# What's the solution to this IQ Test?

My brother showed me an IQ test from a magazine - one of those “what’s the next in this sequence?” deals. He and his friends had solved 14 of the questions but the fifteenth one was a stumper. I found the first fourteen questions prettty easy, but number 15 was like running into a brick wall.

Here’s the question. The answer is supposed to be3 - the trianglebut none of us have any idea why.

Note that the fuzzy/wavy line thing is an artifact of the image process; all lines are non-fuzzy and of equal thickness in the original.

The only thing that jumps out at me is that on the bottom row of designs, the two parts (circle and line segments) appear to change in a pattern. Row 1 has 2 circles and one line segment, Row 2 has 1 circle and 2 line segments…if we keep that pattern, you get row 3 has 0 circles and 3 line segments. The triangle fits the pattern; it has 0 circles and 3 line segments (attached at the ends)

Going of Flander’s idea:

The bottom row starts with two intersections, then one intersection, then zero intersections (just ends).

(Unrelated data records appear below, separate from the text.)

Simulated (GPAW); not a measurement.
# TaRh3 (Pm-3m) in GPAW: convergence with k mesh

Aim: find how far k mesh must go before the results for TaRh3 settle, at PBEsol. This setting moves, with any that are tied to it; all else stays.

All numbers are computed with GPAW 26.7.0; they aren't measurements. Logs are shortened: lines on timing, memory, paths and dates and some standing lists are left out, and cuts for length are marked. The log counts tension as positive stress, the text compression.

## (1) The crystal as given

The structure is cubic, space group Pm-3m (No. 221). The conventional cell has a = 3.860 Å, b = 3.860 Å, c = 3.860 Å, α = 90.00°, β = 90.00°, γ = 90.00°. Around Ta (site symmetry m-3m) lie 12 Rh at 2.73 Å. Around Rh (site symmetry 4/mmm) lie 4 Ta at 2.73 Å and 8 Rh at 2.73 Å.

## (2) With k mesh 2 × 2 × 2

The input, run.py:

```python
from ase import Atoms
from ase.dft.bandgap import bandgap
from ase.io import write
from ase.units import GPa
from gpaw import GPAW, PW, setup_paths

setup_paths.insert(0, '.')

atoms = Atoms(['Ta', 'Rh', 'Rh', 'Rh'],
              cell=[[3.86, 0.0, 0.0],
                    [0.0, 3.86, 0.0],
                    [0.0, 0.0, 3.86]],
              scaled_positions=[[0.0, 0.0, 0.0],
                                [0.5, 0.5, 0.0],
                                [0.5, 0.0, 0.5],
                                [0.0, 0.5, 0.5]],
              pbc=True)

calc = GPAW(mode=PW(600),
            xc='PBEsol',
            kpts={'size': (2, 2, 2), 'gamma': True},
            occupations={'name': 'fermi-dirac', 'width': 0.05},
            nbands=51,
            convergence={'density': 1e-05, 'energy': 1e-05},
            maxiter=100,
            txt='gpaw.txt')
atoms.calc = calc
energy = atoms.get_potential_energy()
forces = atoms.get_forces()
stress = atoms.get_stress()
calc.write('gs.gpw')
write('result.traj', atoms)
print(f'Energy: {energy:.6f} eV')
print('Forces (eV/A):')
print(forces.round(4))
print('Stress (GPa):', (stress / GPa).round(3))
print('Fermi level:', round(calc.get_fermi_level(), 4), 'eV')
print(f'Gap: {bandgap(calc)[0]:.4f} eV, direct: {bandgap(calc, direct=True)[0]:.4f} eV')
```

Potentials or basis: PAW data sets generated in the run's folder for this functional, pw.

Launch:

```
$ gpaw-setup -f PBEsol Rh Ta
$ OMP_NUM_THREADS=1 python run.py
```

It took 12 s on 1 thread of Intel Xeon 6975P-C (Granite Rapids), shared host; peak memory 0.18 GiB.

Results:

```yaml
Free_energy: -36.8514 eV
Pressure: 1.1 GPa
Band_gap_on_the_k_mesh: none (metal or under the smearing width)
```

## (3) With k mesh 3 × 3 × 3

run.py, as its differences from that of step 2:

The rightmost column starts with five segments, then four segments, then three segments.

I think it’s because #3 doesn’t look like any of the other 8 images.

#1 looks like the top right minus the straight line.
#2 looks like the bottom center with the two elements shifted.
#4 looks like the top left with the two elements shifted and one warped.
#5 is the top left done in squares.

#3 is unique, as are the other 8 images.

This sounds like the only relevant images for deciding on what fits in the ? space are the ones in the same column and the ones in the same row, and that the four images in the upper left are irrelevant. Am I understanding your hypothesis correctly?
Roddy

Just as I suspected. Being intelligent is just too damn much work.

I haven’t taken a test like this in a while, but aren’t all of the figures usually relevant? Aren’t there progressions (horizontal, vertical or diagonal) that hold true for all nine positions?

If we count discrete enclosed spaces using triangle as last answer

Top row Left to right 4 - 2 - 1 or not inc. exterior cube space 3-1-0
Middle row Left to right 8 - 4 - 2 or not inc. exterior cube space 7-3-1
Bottom rom Left to right 3 - 2 - 2 or not inc. exterior cube space 2-1 -1

Hmmm… not so good.

What’s the magazine & the issue?

Another possibility:

Count the number of straight line segments in each square:
0 1 1
0 4 4
1 2 3

Note that we can add columns one and two to get column three:

0+1=1
0+4=4
1+2=3

So far I think that everyone’s looking at the wrong things. The answer has to do with the amount of symmetry in the figures. The 3 figures in the upper left corner have only one axis of symmetry. The level of symmetry increases as you move to the lower right. You can eliminate choices 1, 2, and 4 because they only have 1 axis of symmetry. Between 3 and 5, choice 3 has more symmetry and its symmetry is in line with the figures to the left and above the ? cell.

Something like this might be right, but it’s still a little confusing exactly what they were going for:

Number of axes of symmetry:
1 1 0
1 2 4
2 4 3

That’s not a terribly convincing pattern. Let’s look at the following:

1/minimum fraction of a turn before re-attaining original figure:
1 1 2
1 2 4
2 4 3

That’s a much more “patterny” looking thing, although it’s still not clear why one would be expected to infer 3 and not any other number for the bottom-right.

Hm, although, I was wrong; looking more closely, the actual table is:

1/minimum fraction of a turn before re-attaining original figure:
1 1 1
1 2 4
2 4 3

Also not terribly convincing…

I think everyone is over-analyzing the problem. Since Priceguy said the rest of the problems were easy, the solution to this last one shouldn’t be overly complicated. I think KneadToKnow is right, in that the triangle is the only one that doesn’t share any components with the remaining figures.

The solution is:

14 K of G in a F P D

Obviously.

I don’t particularly like that solution, because, if you’re using the logic to eliminate answers 1, 2, 4, and 5, that KneadToKnow is enumerating in his answer, you can make arguments that certain pairs of figures in the square itself are not unique figures.
The logic is too vague and can be used to justify a number of answers. If answer one is eliminated because it’s just the top right corner, rearranged, with the line segment removed, you can just as well say that the top right and bottom left are the same, with the arcs rearranged into circles. Or you could say the middle top or bottom left are the same figure, with an extra circle. There’s just too much leeway to what manipulation is permitted to prevent an answer from being labeled as “unique.”

I don’t like this question, because there seems to be too many possible ways of arriving at a reasonable answer, although I think there may be something to the symmetry hypothesis, although I’m not satisfied with any of the explanations yet.